Master Vithal was an actor who happened to be on the path of the juggernaut of Hindi cinema history. As the hero of the first Indian talkie, Alam Ara, Vithal witnessed the same force that elevated him to a permanent place in film annals, also becoming the cause for the annihilation of his career.
Before the advent of the talkie, this Maharashtrian hero was labelled the Douglas Fairbanks of India and enjoyed immense popularity as the swashbuckling star of early silent stunt films. Master Vithal was discovered by Bombay’s Sharda Film Company, where he helped shape the fledgling action genre in silent films with names like Masked Cavalier and Warrior. People interpreted the success of his rebel heroes as an indication of India’s innate desire to throw off the yoke of the British. In the late 20s, Vithal made a very popular pair with the notorious spitfire, Zebunissa and when he shifted loyalties from Sharda to the bigger Sagar Studios, in 1930, he became famous as the highest paid male star of the time.
In fact, so popular was he that when Ardeshir Irani of Imperial Film Company was planning India’s first talkie, Alam Ara (’31), it was decided that it was imperative to have Vithal as the hero of this Muslim tale of yore. So, though he was not on the Imperial payroll, Master Vithal was signed on for Alam Ara. When his parent studio sued him, it was Mohammed Ali Jinnah (the architect of Pakistan and later its first head of government), who defended Vithal in court.
Tragically, however, it was discovered during the course of the shooting that Vithal just could not speak Hindi well and was consequently shown either unconscious or in a trance for most of the film. Master Vithal’s career in the talkies could not survive this ignominy.

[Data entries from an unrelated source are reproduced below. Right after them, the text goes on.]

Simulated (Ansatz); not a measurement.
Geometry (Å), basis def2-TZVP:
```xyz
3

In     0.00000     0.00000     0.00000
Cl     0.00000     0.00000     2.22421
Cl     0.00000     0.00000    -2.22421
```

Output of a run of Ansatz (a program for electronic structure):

As no talkie offers were forthcoming, Vithal went back to doing silent films in 1932. But the days of the cue cards were obviously over.
With Shahu Modak as the hero, Vithal took to direction and his Awara Shehzada (’33), where he introduced the concept of a double role, was a success. Vithal continued to do the sporadic Hindi or Marathi film but that early luminescence of his career had dimmed.
It remains one of the film world’s greatest ironies that just as Alam Ara entered the history books, it was synchronous with the termination of its hero’s glorious days.